The Wicked Witch’s Past is Catching Her Up
The Guardian has this: “Britons living in the EU face Brexit backlash, leaked paper warns“:-
“The internal document drawn up by the European parliament’s legal affairs committee says it will be down to each member state to decide whether British citizens are allowed to carry on living within their respective borders after 2019, but adds: “The fact that it appears to be particularly difficult for foreign nationals, even if married to UK nationals or born in the UK, to acquire permanent residence status or British nationality may colour member states’ approach to this matter.”
The difficulties referred to are a continuation of the disgraceful policies designed and put in place when Teresa May was Home Secretary. They were originally devised to provide excuses for removing non EU/EEA immigrants. Now they are being deployed to try and force EU/EEA nationals to leave the UK. According to the article a cross-party group of the European parliament has established a task force to investigate the complaints, and a parliamentary hearing is expected to be announced in the coming days, to which a UK minister will be asked to give evidence.
One doubts that the Witch herself will deign to attend, but it will be interesting to see which Minister draws the short straw for attending the hearing and seeking to defend the indefensible.

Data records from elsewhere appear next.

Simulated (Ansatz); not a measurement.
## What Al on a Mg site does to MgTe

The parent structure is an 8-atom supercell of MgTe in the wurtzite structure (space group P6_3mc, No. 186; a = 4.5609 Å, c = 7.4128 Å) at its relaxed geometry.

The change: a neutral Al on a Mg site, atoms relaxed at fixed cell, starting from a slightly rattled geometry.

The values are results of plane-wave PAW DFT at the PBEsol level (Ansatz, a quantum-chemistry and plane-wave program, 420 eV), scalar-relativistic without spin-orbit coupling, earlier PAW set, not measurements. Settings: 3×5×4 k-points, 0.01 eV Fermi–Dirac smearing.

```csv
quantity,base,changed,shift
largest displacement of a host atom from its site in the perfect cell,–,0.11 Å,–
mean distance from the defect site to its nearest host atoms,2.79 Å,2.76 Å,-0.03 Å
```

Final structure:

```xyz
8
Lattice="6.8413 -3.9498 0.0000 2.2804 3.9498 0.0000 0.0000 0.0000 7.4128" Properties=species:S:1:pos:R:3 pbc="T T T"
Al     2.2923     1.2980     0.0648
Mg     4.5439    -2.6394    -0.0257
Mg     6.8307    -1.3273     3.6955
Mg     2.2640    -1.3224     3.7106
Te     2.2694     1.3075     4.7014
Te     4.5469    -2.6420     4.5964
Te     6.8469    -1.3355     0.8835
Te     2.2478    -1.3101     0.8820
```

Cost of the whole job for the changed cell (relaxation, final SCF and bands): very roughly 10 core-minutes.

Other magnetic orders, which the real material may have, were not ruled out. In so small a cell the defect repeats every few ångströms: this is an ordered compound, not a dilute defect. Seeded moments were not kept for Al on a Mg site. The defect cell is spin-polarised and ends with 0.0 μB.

What’s Wrong with the Process
For an understanding of what will be troubling the EU Parliament’s Legal Affairs Committee see the remarks of Andrew Tingley, a partner of the prominent firm of solicitors, Kingsley Napley, who specialises in immigration matters as also reported in the Guardian: “EU citizens in UK could face ‘deliberate hostility’ policy after Brexit“:-
- The Home Office has deliberately operated a “hostile environment” policy for years in an effort to get non-EU immigration numbers down;
- The Home Office has in effect outsourced immigration control to employers, landlords, banks and airlines, allowing them to seek proof of residency and create havoc for people if they do not have documents.
- If a non citizen does not have the proper residence document (a) an employer can terminate employment, (b) his landlord may not renew his lease (c) the DVLA can revoke his driving licence (d) his bank may close his account and he will start to get letters, phone calls and text messages telling him to leave the UK or be deported.
EU residents who have applied for a permanent resident card are faced with the completion of an 85 page form – it can be seen on line here on the INS website. It is what one might describe as typical of the nastiness of the Wicked Witch and her minions. It costs £65 for each adult and child applying. For the full horror see also the Guidance Notes also on the INS web site.
See also one of the many stories: “Brexit: Dutch woman who was told to leave UK now allowed to stay – Monique Hawkins, who has lived in Britain for 24 years, secures permanent residency a week after Guardian revealed plight” which includes this comment:-
“Her case shows how ill-equipped the Home Office will be if all EU citizens settled in the UK have to go through the permanent residency process. The Home Office has a backlog of 100,000 applications and says they can take up to six months to process. The 3million, a group campaigning for the rights of EU citizens to remain in the country, has calculated that it could take 47 years to process 3 million applications at the current rate“.
Can this be Fixed ?
There is a chance that sanity will prevail as the Brexit Bill moves to the Lords. In the Upper House the Government does not have a majority.
The Second Reading Debate is scheduled for 20-21 February and a number of proposed amendments to the Bill have already been tabled – see the Running List of Tabled Amendments up to 13th February 2017. Already two of the tabled amendments seek to protect the rights of EU/EEC nationals in the UK.
If the view of the EU Parliament’s Legal Affairs Committee is correct and it results that each member state will have to decide how it will deal with the rights of UK residents post Brexit, then it is highly desirable that the UK Parliament sets a good example.
The House of Lords can do much to make a start on this issue. Any amendment they make will have to return to the Commons. The process is known as “parliamentary ping-pong”.
But it is the Government which has set its timetable for notifying the UK’s intention to leave the EU. It may have to concede some matters in order to meet the timetable.